An effort to repeal the state’s new commerce tax suffered a likely fatal setback on Wednesday after the Nevada Supreme Court ruled a petition that’s been circulating for several months isn’t fit for the ballot.
Justices said in their order that the summary of the measure’s effect, which appears on the signature-gathering material, is inadequate because it doesn’t tell voters that the measure could unbalance the state budget by tens of millions of dollars. They ordered that signatures collected so far are invalid.
“By ignoring the significant effect the referendum would have on the balanced budget mandate, the description of effect suggests that no such effect exists and is thus materially misleading,” Justice Nancy Saitta wrote in concurring with the full court’s ruling. “The petition’s signers have been both deceived and misled.”
The ruling is a major setback for the RIP Commerce Tax group led by Republican Controller Ron Knecht, even though justices sided with his group on some arguments. RIP Commerce Tax had gathered about 20,000 signatures as of early May, and would have to start over again to collect the more than 55,000 signatures needed by June 21 to qualify the referendum for the ballot.
Knecht said he disagreed with the court’s assessment that the repeal would unbalance the state budget. He said the Legislature will pass a budget late next spring that can account for the estimated $60 million that the state wouldn’t collect next summer.
“With all due respect, we believe the Nevada Supreme Court’s decision reflects a misunderstanding of the facts about the effect of a commerce tax repeal,” he said in a statement. “We are evaluating our options for clarifying these matters, resolving the court case and getting the required signatures.”
Defenders of the tax said they were pleased with the decision.
“We’ve argued all along that the RIP Commerce Tax petition would have grave and lasting consequences to the State of Nevada,” said Matt Griffin, an attorney for the Coalition for Nevada’s Future, a group funded by casinos and other business groups. “Nevada’s parents and school children can celebrate today’s decision.”
The commerce tax, which applies to businesses that make more than $4 million each year in Nevada revenue, passed last year as a way to pay for new education initiatives. Opponents said it was a betrayal after voters in 2014 overwhelmingly rejected a margins tax on businesses.
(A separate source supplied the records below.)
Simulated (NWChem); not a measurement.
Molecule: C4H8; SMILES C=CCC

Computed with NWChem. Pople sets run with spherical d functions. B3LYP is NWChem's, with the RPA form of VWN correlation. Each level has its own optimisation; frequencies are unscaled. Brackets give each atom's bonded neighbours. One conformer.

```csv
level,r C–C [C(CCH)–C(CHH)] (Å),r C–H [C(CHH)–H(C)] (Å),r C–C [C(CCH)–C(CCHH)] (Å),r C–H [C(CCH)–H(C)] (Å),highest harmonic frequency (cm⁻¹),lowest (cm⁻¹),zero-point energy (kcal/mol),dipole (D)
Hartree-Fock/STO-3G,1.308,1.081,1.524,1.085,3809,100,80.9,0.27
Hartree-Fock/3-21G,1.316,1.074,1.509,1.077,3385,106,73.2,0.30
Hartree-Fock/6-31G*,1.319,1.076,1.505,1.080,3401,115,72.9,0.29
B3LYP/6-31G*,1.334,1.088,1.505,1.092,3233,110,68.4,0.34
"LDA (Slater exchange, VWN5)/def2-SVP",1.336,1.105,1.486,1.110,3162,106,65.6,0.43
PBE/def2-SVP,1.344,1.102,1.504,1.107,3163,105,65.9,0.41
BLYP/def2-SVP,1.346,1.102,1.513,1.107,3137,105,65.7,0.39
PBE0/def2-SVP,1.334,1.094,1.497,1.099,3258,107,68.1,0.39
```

Supporters of the commerce tax were trying to stop the measure before it qualifies for the ballot because it would have consequences whether or not voters pass it. If voters approved the referendum, the tax would be abolished. But if they rejected it, the tax would be frozen in statute until another statewide vote on it.
Commerce tax proponents said that prevents the Legislature from fixing flaws and adjusting rates. Commerce tax foes contend that’s a good thing and would prevent lawmakers from expanding the tax to smaller businesses.
“I appreciate the Nevada Supreme Court for moving quickly to resolve this important issue. The sponsors of this referendum owed it to the voters to explain the effect signing this petition would have on the state budget and most importantly, students and classrooms across Nevada. This decision is a victory in the fight for transparency and a citizen’s right to accurate and truthful information,” Gov. Brian Sandoval said.